Isn't there enough premade distros that are easy to handle around?

-- 
Jesús Guerrero




Re: [gentoo-user] Re: Gentoo's advantage: 'optimized for your system' -- huh?

2009-02-05 Thread Jesús Guerrero
El Jue, 5 de Febrero de 2009, 20:00, Mike Edenfield escribió:
 On 2/5/2009 7:01 AM, Volker Armin Hemmann wrote:


 no. He is an idiot if he does not read the docs. Simple. Like people
 who don't read the manual to their car or vcr and then complaining if
 something does not work. Idiots.

 They should read the manual is *not* a valid design goal for a system.
 At best, it's a justification or rationalization when outside
 constraints force a design to be non-intuitive.
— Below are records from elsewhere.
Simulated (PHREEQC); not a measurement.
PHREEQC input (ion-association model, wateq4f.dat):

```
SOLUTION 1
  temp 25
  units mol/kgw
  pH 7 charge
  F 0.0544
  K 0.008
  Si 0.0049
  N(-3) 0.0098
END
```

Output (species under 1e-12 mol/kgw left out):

Gentoo is not a distro. You don't use it, It's a metadristro
that can be used to build a proper distro, after that you can
use the final product.

 Given the choice between two otherwise equally functional systems (of
 any sort -- electronic, mechanical, digital, etc); if one requires me to
 spend extensive time reading an instruction manual to use and the other is
 designed to be easy to use out of the box -- the idiot is the person
 wasting their time reading instead of being productive.  To use your own
 example, I have no problem figuring out how to start my car, turn on the
 A/C, tune my radio, and drive to work without reading the
 automobile manual.

No. Your point is valid but in the other sense. If you are choosing
the wrong tool for you, it's your problem. If you don't want to
build a system from scratch but you insist on using Gentoo and you
insist that it MUST be easy to use, then you are the one that screw
the thing up.

I want to remove some screws, but I want to do it with my hammer!!!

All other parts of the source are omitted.